In Afghanistan, an increasingly brazen insurgency threatens to overturn hopes for stability.  In the absence of a greater U.S. and NATO commitment, the NATO-ISAF mission in Afghanistan struggles to contain a growing insurgency.  This week alone saw a dramatic surge in violence.  Insurgents struck a French patrol operating near Kabul, an attack which “killed 10 French soldiers and wounded 21 in a major battle… the biggest single loss of foreign troops in combat there since 2001.” In Khost province, waves of suicide bombers attempted to breach a NATO military base called Camp Salerno. “On Monday, a car bomb was detonated outside the base, killing 10 Afghans and wounding 13… On Tuesday, insurgents followed up with a second attack,” that involved “as many as 10 suicide bombers.”  [Reuters, 8/19/08. Washington Post, 8/20/08]

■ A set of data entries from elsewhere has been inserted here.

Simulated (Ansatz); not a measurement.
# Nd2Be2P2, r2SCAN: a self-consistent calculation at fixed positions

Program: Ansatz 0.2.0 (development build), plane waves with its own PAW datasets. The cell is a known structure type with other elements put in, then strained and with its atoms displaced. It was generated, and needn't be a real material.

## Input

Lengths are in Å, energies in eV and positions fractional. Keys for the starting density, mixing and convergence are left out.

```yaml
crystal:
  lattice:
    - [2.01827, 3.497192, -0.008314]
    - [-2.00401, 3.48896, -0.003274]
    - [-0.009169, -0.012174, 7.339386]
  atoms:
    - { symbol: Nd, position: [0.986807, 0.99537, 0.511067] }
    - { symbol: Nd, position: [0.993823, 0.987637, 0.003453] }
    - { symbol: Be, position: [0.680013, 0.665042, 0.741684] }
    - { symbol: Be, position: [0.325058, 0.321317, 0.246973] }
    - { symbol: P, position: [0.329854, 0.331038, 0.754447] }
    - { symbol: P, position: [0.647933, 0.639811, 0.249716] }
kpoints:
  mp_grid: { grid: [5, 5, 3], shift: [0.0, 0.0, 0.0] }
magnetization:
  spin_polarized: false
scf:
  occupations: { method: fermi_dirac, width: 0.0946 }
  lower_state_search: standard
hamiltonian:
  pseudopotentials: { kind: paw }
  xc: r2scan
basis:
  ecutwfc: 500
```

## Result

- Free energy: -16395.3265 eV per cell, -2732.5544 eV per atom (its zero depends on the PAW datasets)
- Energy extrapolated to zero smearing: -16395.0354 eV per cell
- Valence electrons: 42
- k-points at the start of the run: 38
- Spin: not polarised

Russia ignores bluster from Bush, McCain, continues to fortify positions in Georgia – as U.S. has little leverage and seems to lack a broader strategy.
Reports indicate that despite protests from the Bush administration, Russia has refused to fully withdrawal from Georgian territory. There is a need for a broader strategy. “‘Outrage is not a policy,’ said Strobe Talbott, who was deputy secretary of state under President Clinton and is now the president of the Brookings Institution. ‘Worry is not a policy. Indignation is not a policy. Even though outrage, worry and indignation are all appropriate in this situation, they shouldn’t be mistaken for policy and they shouldn’t be mistaken for strategy.’” The failure of the Bush administration’s personality-driven approach, has meant that “Washington’s menu of options pales by comparison to Moscow’s. Masha Lipman, an analyst at the Carnegie Moscow Center, said ‘there’s a lot more’ that the United States needed from Russia than the other way around, citing efforts to secure old Soviet nuclear arms, support the war effort in Afghanistan and force Iran and North Korea to give up nuclear programs. ‘Hence Russia has all the leverage,’ she said.” [NY Times, 8/22/08]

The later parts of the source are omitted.